Verizon's V CAST video service

For some reason, Verizon thought that people wanted to watch video clips on their mobile phones, so they launched a $15-per-month service to deliver them.


"Lost" recap. This is the
best the image quality gets.
To receive them, you need an EV-DO phone. EV-DO is a new data transmission standard, allowing compatible phones to receive data at typical speeds of 400-800 Kbps and peak speeds of 1.5 Mbps. EV-DO coverage is available in a bunch of big cities, and Verizon keeps adding more. Sprint just launched their version, but it's not as widely available yet.

With such a great high-speed data network, Verizon could have greatly improved their Mobile Web service, which currently allows you to view little "web pages" (using WAP, a very stripped-down version of HTML) but only within the Verizon content site, which contains almost nothing. Or they could have greatly improved the sound quality of voice calls. Or they could have allowed their phones to act as high-speed modems for laptops and PDAs.

Instead, they've chosen this opportunity to give us low-quality video service... for all of those opportunities most people get throughout the day to stare at their phone's 2-inch screen for 5-10 minutes to watch a movie or news report.

Assuming that someone actually finds this useful and worth $15 per month, what's it like?

Connecting to the service takes about 10 seconds with full reception, or 30-50 seconds with weak reception. Then you're greeted with a wonderful message familiar to streaming video users.

Buffering. Great. The initial buffering takes about 10-20 more seconds with good reception. If reception decreases at all during playback, which is likely if you're moving at all or the wind is blowing in the wrong direction, it pauses to buffer more. Any less than full reception, and it's like watching RealVideo streams in 1999 over a 56K modem from an overloaded server.

From launching the V CAST browser to the beginning of video playback, you'd be lucky to wait less than 30 seconds. You'll likely be waiting a minute or two. So to take advantage of V CAST, you need a situation where you're relatively stationary for at least a few minutes and you actually want to watch a grainy 3-minute video clip.

So what's available?


NBC News

Desperate Housewives

Sesame Street

You can get few-minute news summaries from NBC News and CNN, few-minute episode recaps from popular TV series, and scene clips from Sesame Street - for all of those young children who have EV-DO mobile phones and V CAST plans, of course.

You can even download music videos for popular songs... for an extra $3.99 each. Yes, I'm serious. Verizon expects customers to pay $4 for a music video, viewable only on their phones with 2-inch screens with bad monaural sound through a speakerphone. I can't fathom why anyone would actually do this.

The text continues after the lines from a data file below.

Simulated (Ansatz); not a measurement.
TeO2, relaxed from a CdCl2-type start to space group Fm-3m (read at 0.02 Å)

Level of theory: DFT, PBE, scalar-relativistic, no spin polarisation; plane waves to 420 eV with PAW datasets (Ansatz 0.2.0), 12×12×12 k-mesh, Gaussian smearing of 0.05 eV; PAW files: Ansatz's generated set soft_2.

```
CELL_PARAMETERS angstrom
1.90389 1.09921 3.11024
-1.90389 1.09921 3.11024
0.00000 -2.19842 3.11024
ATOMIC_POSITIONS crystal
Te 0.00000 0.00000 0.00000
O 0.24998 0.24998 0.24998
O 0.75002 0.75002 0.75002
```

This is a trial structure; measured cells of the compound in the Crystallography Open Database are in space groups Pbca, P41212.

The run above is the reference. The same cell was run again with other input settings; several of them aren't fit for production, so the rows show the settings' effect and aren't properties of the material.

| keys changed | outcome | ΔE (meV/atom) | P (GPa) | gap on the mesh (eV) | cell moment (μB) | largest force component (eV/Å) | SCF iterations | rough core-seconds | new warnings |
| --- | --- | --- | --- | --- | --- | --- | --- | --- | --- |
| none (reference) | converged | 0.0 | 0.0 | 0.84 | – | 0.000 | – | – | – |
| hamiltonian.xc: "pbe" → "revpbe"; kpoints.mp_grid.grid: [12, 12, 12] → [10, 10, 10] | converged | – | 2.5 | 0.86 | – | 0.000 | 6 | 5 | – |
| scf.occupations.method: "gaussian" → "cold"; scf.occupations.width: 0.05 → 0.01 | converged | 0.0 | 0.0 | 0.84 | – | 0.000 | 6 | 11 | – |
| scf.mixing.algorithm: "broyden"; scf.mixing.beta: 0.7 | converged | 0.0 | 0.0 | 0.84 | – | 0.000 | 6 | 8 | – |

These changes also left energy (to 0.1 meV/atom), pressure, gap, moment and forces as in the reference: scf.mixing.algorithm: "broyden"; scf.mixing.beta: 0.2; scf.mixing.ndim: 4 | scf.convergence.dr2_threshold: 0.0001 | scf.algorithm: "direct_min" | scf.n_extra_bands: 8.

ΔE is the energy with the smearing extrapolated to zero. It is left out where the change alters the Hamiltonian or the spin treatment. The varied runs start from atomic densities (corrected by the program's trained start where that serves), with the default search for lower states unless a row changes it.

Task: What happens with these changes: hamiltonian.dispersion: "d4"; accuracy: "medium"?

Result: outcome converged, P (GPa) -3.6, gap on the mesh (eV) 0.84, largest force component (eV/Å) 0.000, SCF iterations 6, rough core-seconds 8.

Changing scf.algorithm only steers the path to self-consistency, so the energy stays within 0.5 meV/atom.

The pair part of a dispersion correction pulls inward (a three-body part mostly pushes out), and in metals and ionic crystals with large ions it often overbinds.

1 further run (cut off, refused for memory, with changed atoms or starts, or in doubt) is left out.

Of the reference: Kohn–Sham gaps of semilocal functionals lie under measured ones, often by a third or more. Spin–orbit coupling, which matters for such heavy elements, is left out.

The video quality is mediocre at best. It's highly compressed "3G" MPEG-4, but it looks like old MPEG-1 video clips from The 7th Guest. They're about 176x144 at 15 frames per second. Compression artifacts are very noticeable, especially in dark or moving scenes. It's like watching movies filmed with a $30 webcam from 1998 in a dimly-lit room.

The audio frequently loses synchronization with the video, which is particularly annoying when watching news anchors deliver a story. While I'm not willing to pay $4 to find out, I imagine this is particularly fatal for a music video.

The video selection isn't great, either: the various categories only have 3-8 videos each, and most of them are only updated weekly.

I can think of many better things to do with $15 every month.

Rated 1/5

Overall

Verizon is solving a problem that nobody has. And they're not solving it very well. It's a novelty at best, but it's certainly not worth paying for.